Decorative, three dimensional jewelry has prehistoric origins. However, it has only been in recent years that modern technology and materials have affected societies attitudes about what jewelry can be and how it can be applied. The decorative three dimensional jewelry of the present invention eliminates the limitations of traditional jewelry and offers substantial advantages. The present invention jewelry is lightweight, formed from plastic material e.g. semi-flexible molded plastic, and may be created, for example, by partially blown plastic foam. Alternatively, polymer coated molds with foamed insitu centers may be used. Other processes similar to these may also be employed. The lightweight construction of the present invention jewelry may be molded into any predetermined three-dimensional shape and may take on any sculptured configuration imagined, with a topography having peaks or high points at varying elevations and having impressions or low points at varying elevations. Additionally, this lightweight plastic material is nonconductive and noncorrosive eliminating the traditional jewelry problems of tarnishing, discolorization of the skin, expense of precious metals, related theft concerns, etc.
The back side of the present invention jewelry will be formed to be substantially flat, and will be coated with an adhesive. This formation will allow the flat surface of the jewelry to be securely adhered to any area of a persons skin, clothing or otherwise. The use of the adhesive, in place of the tradition jewelry fastening devices such as chains, pins and clasps, removes the limitations of where and how the jewelry can be applied. Similarly the adhesive removes the added costs of other mechanical fasteners and adds to jewelry's manufacturability.
To ensure ease of use for the adhesive jewelry fastener, a peelable, removable protective layer is placed over the adhesive on the flat side of the jewelry. This layer prevents the jewelry from adhering to other surfaces until the user so desires. When the jewelry is to be worn, the protective layer is pealed off the adhesive and discarded. The jewelry is then placed against the surface, to which it is to be applied, and pressed firmly. The adhesive will adhere the jewelry to any part of the body, clothing or otherwise and will remain in such a location until removed. Optionally, multiple backings may be supplied to the user so that repeated storage, use and reuse is achieved. When one backing loses its adhesiveness, a new, e.g. double backed adhesive tape, cut to the contour of the device, will be used to replace it.
Referring now to FIG. 1, there is shown an oblique front view of one preferred embodiment of the detailed decorative three dimensional sculptured jewelry. The embodiment consists of a decorative three dimensional sculptured ornamental design 1 and a flat back surface 2. It should be noted that both the peaks and the impressions thereon having varying elevations above the back surface 2. This is vividly shown in FIG. 2.

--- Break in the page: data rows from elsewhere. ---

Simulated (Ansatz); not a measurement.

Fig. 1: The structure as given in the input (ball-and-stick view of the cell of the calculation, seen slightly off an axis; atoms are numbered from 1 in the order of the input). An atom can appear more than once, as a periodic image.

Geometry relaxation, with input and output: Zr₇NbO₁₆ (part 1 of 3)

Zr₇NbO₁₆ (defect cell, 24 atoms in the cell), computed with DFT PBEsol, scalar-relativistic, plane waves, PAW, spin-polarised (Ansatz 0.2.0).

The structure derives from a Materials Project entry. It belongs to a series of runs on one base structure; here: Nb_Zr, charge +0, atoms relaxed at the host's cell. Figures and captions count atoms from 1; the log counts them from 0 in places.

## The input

FIG. 2 shows an oblique view of a cross-sectional cut of the decorative three dimensional jewelry 1, cut along cross-sectional line A--A. The oblique view from FIG. 2 shows cross-sections of the laminations and the semi-flexible molded blown foam material 5, which creates an embodiment of detailed decorative three dimensional sculptured ornamental jewelry 1. FIG. 2 shows a cross-section of the flat back surface 2 of the decorative three dimensional jewelry 1, the cross-section of the adhesive layer 4 that coats the flat back surface 2, and the cross-section of the protective, peelable, removable layer 3, that protects the adhesive layer 4 and has the same dimensions of the flat back surface 2. FIG. 2 shows the protective, peelable, removable layer 3 in the partially removed position, exposing half of adhesive layer 4. In addition, FIG. 2 illustrates the sculptured front peaks typified by peaks 7, 8, and 9 and impressions typified by impressions 10, 11, and 12. These peaks and impressions having varying elevations relative to the back surface 2, creating true sculptured detail.
The view of the partially removed protective, peelable, removable layer 3, is best shown in FIG. 3. FIG. 3 shows an oblique view of the flat back surface 2 of the decorative three dimensional sculptured ornamental jewelry 1. FIG. 3 also shows the protective, peelable, removable layer 3 in its partially removed state, exposing the adhesive layer 4 that covers the flat back surface 2.
To adhere the decorative three dimensional sculptured ornamental jewelry 1 to any part of a persons body, clothes, or otherwise, the protective, peelable, removable layer 3 is removed, exposing the adhesive layer 4. The flat back surface 2 of the decorative three dimensional sculptured ornamental jewelry 1 is then pressed against the surface of the desired location. The adhesive layer 4 then temporarily adheres the semi-flexible molded blown foam material 5 of the decorative three dimensional sculptured ornamental jewelry 1 to any surface on which it is applied.
As mentioned, the plastic sculptured jewelry of the present invention has a substantially flat back and a three dimensionally sculptured front. It may be cast or molded and may be solid plastic or blown. Preferably, it is at least partially blown for some flexibility and economy of materials. It may be made of two distinct materials and may be filled. The choice of particular plastics, etc. is within the skill of the artisan. Likewise, colors, dyes, paints and finishes may be any conventionally available in the plastics industry. However, regardless of whether the present invention jewelry is formed by casting or molding with a single component, a layered structure or an integral skin foam, the cavity is a casting or sculpturing process must be such that it will create both peaks and impressions of varying elevations to yield true, detailed sculptured products.
Obviously, numerous configurations, colors and materials can be used in varied forms of the present invention. It is therefore understood that within the scope of the appended claims, the invention may be practiced otherwise than as specifically described herein.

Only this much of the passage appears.